They said that “waiting longer to shift to fiscal consolidation might also have allowed for less aggressive monetary expansion, with less negative side-effects”.

Their critique is devastating to Osborne: “The policy mix of fiscal consolidation coupled with monetary expansion that the IMF advocated for advanced economies since 2010 appears to be at odds with longstanding assessments of the relative effectiveness of these policies in the conditions prevailing after a financial crisis characterised by private debt overhang. In particular, efforts by the private sector to deleverage rendered credit demand less sensitive to expansionary monetary policy, irrespective of its ability to maintain low interest rates or raise asset prices. Meanwhile, a large body of analysis, including from the IMF itself, indicated that fiscal multipliers would be elevated following the crisis, pointing to the enhanced power relative to the pre-crisis environment of expansionary fiscal policy to stimulate demand.” Yup.

Many of us tried to explain that to George before he embarked on his reckless austerity path that produced the third worst recovery in 650 years, behind only the Black Death and the South Sea Bubble. The economy was growing at escape velocity when he inherited it in May 2010 but then the economy flatlined for three whole years until picking up in 2013. GDP per head remains well below its peak level at the start of 2008. Most of the growth we have seen has come from a rise in the 16+ population, which is up 2.5 million (5 per cent) since January 2008 and 1.5 million since May 2010 (3 per cent), mostly through immigration.

The number of workers born outside the UK is up by nearly 900,000 since May 2010, of which 380,000 are from the A10 Accession countries of Europe. Migrants from the A8 countries (excluding Malta and Cyprus) have employment rates of 81.5 per cent. For workers from the EU as a whole it is 79.3 per cent, compared with 73.2 per cent for those born in the UK.

In response to Ukip’s rise in the polls the Tories have been sharpening their attacks on migrants, suggesting that they will attempt to restrict free movement of people to the UK from the European Union. This was quite rightly immediately booted into touch by Chancellor Angela Merkel as inconsistent with membership of the EU.

Difficulties for the Tories over immigration were compounded further last week by the widely reported publication of a paper by Christian Dustmann and Tomasso Frattini. The authors investigated the fiscal impact of immigration on the UK economy, and found major economic benefits. They found that immigrants from the European Economic Area (EEA) have made a positive fiscal contribution, even during periods when the UK was running budget deficits, while non-EEA immigrants, not dissimilar to natives, have made a negative contribution. For immigrants that arrived since 2000, contributions have been positive throughout, and particularly so for immigrants from EEA countries. Notable is the finding of a strong positive contribution made by immigrants from countries that joined the EU in 2004. Dustmann and Frattini concluded that the recent wave of immigrants, those who have arrived in the UK since 2000, “have contributed far more in taxes than they have received in benefits”.
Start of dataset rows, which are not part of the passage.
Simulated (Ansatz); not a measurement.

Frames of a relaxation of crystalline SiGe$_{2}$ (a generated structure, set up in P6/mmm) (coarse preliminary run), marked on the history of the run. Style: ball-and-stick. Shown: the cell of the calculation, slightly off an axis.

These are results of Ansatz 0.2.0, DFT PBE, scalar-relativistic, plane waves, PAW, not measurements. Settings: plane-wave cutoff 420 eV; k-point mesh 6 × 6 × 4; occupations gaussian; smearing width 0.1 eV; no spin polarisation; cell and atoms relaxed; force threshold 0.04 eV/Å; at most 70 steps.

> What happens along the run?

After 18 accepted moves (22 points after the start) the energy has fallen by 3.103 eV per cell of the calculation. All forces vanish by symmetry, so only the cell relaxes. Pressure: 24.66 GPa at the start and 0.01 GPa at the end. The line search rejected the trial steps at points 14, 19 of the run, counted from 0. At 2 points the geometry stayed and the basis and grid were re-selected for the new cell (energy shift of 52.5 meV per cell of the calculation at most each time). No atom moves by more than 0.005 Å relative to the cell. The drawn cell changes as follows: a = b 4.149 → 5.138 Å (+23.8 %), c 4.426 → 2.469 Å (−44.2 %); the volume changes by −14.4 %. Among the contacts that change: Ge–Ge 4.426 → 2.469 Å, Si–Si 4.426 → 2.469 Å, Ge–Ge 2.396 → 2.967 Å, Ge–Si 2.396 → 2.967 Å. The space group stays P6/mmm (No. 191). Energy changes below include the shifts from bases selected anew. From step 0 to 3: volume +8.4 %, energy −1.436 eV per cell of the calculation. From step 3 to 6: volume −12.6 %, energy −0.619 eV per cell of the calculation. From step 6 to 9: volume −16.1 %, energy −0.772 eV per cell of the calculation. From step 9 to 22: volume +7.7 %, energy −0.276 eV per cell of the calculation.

Last week also saw further bad news for Mr Osborne on animal spirits in the UK, only seven months before the election. It now seems business and consumer confidence started to collapse around the spring of 2014 both in the UK and in the eurozone. The first chart shows the recent falls in the services and the composite of construction, manufacturing and service Purchasing Managers Indexes (PMI) for the UK. The services PMI in October fell to a 17-month low of 56.2 in September. There was also a slowdown in the rate of new business growth to a five-month low.

The second chart shows the fall in the UK Economic Sentiment Index (ESI), which the EU Commission conducts monthly. The ESI is a combination of four business confidence indices (retail, industry, construction and services) along with a consumer confidence index. I also include the service sector business confidence index. Both of these started falling in June. The ESI is also constructed in every EU country and it started falling in the spring in both the EU as a whole and the eurozone. The YouGov/CEBR Consumer Confidence Index for the UK also started falling in April. It dropped by 4.6 points in October. This is the largest month-on-month fall since July 2010 and it now stands at its lowest level since December 2013.

The weakness in the eurozone appears to be spreading rapidly to the UK. Confidence appears headed down, down, down.

Disinflation – slowing rates of price increases – also appears to be spreading and may soon become outright deflation, where prices start to fall. Oil prices, commodity prices including food prices all continue to fall. The British Retail Consortium reported that food inflation fell in October to 0.1 per cent after three consecutive months at 0.3 per cent — the lowest recorded rate since the series began in December 2006. Fresh food had its lowest deflation rate since the series began in December 2006, falling to 0.4 per cent from September’s flat rate.

The Consumer Price Index is likely to soon fall below 1 per cent, requiring the first letter from the Bank of England’s Monetary Policy Committee explaining why inflation is so far below target. Rate rise anyone?